Budapest international book festival awards grand prize to Turkish writer Pamuk

Source: Xinhua| 2017-04-21 04:30:11|Editor: Zhou Xin
HUNGARY-BUDAPEST-INTERNATIONAL BOOK FESTIVAL-GRAND PRIZE

Turkish winner of Nobel Prize in Literature Orhan Pamuk (R) receives the Budapest Grand Prize on the opening day of the 24th Budapest International Book Festival in Budapest, Hungary on April 20, 2017. The 24th Budapest International Book Festival was inaugurated on Thursday with the attribution of the Budapest Grand Prize to Turkish winner of Nobel Prize in Literature Orhan Pamuk. (Xinhua/Sandor Bankuti)

BUDAPEST, April 20 (Xinhua) -- The 24th Budapest International Book Festival was inaugurated on Thursday with the attribution of the Budapest Grand Prize to Turkish winner of Nobel Prize in Literature Orhan Pamuk.

"I write novels so that I can sympathize and understand the souls of people who think in completely different ways from mine," Pamuk said, when receiving the award. Pamuk is the honorary guest of the festival this year.

"Everywhere in the world, people want to be modern and state-of-the-art, but they also want to keep their identity and heritage, which gives birth to many contradiction, and I am a man who loves these paradoxes," the author added.

The prize was given to him by deputy mayor of Budapest, Alexandra Szalay-Bobrovniczky, and Andras Sandor Kocsis, president of the Association of Hungarian Publishers' and Booksellers' Association.

"The more than 20 years of history of the Budapest International Festival, which became one of the most important book festival of the region, proves that it is good to read, and that printed words have no alternatives," Hungarian State Minister for Culture and Science Diplomacy Istvan Ijgyarto told the opening ceremony.

Besides Pamuk, the four countries of Visegrad, the Czech Republic, Slovakia, Poland and Hungary were also at the center of the book festival.

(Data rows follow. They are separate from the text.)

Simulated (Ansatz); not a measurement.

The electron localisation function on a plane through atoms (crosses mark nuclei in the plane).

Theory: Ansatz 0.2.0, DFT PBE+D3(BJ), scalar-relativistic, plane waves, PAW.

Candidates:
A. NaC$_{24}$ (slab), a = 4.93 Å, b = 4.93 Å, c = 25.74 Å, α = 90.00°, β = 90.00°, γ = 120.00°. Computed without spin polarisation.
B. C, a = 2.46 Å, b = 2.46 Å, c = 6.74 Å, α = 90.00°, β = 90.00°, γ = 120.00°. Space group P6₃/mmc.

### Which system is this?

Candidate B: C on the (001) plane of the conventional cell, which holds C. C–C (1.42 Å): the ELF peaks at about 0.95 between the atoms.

"The spirit, the way of life, the community of values and destiny of Central Europe binds the Visegrad countries, despite all of the existing conflicts of interests and the harms inflected upon each other over the course of history," Ijgyarto added.

"Our literatures are unique, but they do influence and draw from one another," he also said.

Besides authors, the Visegrad countries were also represented by many translators and publishers.

The book festival will close on Sunday.